As autumn closes in on the northern hemisphere, it's nice to think back on the beauty and rebirth that occurs during the spring, when nature comes back to life following winter. In central California we see green meadows and hillsides dotted with oak trees. Purple lupines grow in profusion amidst the grasses in the meadows and other open spaces.
Because of the Mediterranean climate that dominates California, spring and autumn are polar opposites. Typified by cool, wet winters, and hot, dry summers, Mediterranean climates undergo a big shift from spring to autumn. Fueled by winter rains, spring is a time of amazing growth, and development of an emerald green mantle over the undisturbed landscape. Wildflowers spring up, trees show off a full blanket of leaves, and everything looks clean and new. But once the rains end for the year, usually in March or April, the landscape begins to change. The once green spaces begin to slowly turn brown, wildflowers die-back, and all of the plant-life begins to prepare to wait out the long dry season. By fall, the once green hills are now a shade of golden brown. The land takes on a warm bronze look. Soils are dry and so are most of the plants. This is also when hot, dry winds from the Great Basin to the east begin to flow down toward the Pacific Ocean, drying everything in their path, and raising temperatures. Besides an increase in temperatures, these winds also increase the risk of wildfires. It is in the autumn that California is most likely to burn.
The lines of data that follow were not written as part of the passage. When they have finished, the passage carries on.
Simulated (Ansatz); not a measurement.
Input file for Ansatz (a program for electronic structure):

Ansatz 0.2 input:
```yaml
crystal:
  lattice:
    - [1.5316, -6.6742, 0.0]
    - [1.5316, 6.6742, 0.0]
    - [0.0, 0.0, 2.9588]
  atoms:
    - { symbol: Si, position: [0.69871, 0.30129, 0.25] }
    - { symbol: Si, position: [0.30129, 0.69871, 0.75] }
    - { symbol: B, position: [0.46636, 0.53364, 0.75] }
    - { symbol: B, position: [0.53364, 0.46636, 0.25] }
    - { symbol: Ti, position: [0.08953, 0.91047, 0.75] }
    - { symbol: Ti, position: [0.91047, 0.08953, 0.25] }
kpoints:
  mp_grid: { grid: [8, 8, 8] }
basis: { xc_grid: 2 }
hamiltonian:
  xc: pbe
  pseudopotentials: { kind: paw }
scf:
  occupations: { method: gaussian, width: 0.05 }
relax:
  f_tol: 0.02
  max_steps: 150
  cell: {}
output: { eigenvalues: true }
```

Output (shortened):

Unfortunately, with the warming climate, the likelihood of wildfires in California has increased and spread to other seasons of the year. A warmer climate means less precipitation falling as snow, and thus less of a snow pack in the Sierra Nevada mountains to serve as a natural reservoir of water that would normally be released at just the right time to provide moisture for plant growth in the late spring and early summer. But as the west experiences continued drought and warming temperatures, there is less snow and the dry conditions normal to the autumn, are spreading to other parts of the year.
Short of being able to reduce the temperature increases we are experiencing, we need to plan for a future where the conditions we once took as normal are now displaced by a new normal. Our ability to adapt may be sorely tested in the coming decades. I can only hope that we can make changes and preparations now that may lessen the impact on future generations.
This image was taken with a Canon 5D MkIII dSLR with an EF 100-400 mm f/4.5-5.6L IS USM lens zoomed to 100 mm. Exposure was set to 1/350 sec at f /9.5 and ISO 800.